State Department officials call it a short-term, interim step with the aim of getting Iran to the bargaining table. Once there, as the group has demanded all along, Iran is supposed to suspend all its nuclear work for the duration of negotiations, while the Security Council would suspend its sanctions.
"We have seen some positive remarks," says one official. But whether Iran would be willing to comply and reverse its position on an issue ballyhooed as a national cause remains in deep doubt.
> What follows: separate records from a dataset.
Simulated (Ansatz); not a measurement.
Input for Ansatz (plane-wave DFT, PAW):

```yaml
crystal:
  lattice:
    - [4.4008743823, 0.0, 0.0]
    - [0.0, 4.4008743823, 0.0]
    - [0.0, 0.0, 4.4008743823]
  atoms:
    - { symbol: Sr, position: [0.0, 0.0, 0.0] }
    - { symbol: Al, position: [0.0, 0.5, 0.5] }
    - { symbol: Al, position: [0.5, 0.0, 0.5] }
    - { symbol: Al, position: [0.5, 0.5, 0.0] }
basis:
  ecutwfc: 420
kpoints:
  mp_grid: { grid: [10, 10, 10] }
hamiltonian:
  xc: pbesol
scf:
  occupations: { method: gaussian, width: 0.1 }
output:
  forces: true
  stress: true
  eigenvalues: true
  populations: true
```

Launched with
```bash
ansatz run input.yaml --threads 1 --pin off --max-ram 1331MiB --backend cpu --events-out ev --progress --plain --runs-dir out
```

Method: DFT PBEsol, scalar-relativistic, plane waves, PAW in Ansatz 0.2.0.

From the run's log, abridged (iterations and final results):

The negotiating group has sweetened the incentives Iran would receive in a future nuclear deal, acknowledging not only that Iran has a right to develop peaceful nuclear energy but that it would receive technical and financial help for proliferation-resistant light-water reactors. The official at State calls the package "generous" and says the administration remains committed to a diplomatic resolution.
Tehran is showing unaccustomed interest, if vaguely. Iranian Foreign Minister Manouchehr Mottaki told American journalists in New York this month that he sees potential for new talks and that the proposal from the United States and its negotiating partners was being closely examined. Ali Akbar Velayati, the foreign policy adviser to Iran's supreme spiritual leader, has publicly urged accepting negotiations. His boss, Ayatollah Ali Khamenei, is Iran's ultimate authority on foreign and defense policy—not the country's president, Mahmoud Ahmadinejad.
"His [Ahmadinejad's] influence on the nuclear file has waned, and Khamenei is firmly in charge," says Karim Sadjadpour, an Iran specialist at the Carnegie Endowment for International Peace.
Indeed, Khamenei's hand may be behind the perplexing pairing of modest Iranian overtures with the blunt warnings against an attack on Iran's nuclear facilities by either the United States or Israel that accompanied the missile firings in early July. The main impulse behind the Iranian test-firings seemed to be to deter any attack rather than to advance its military capabilities. One Revolutionary Guards official allied with Khamenei vowed that if there were a strike on Iran, "Tel Aviv and U.S. naval fleet in the Persian Gulf will be the first targets which will be set on fire in Iran's crushing response."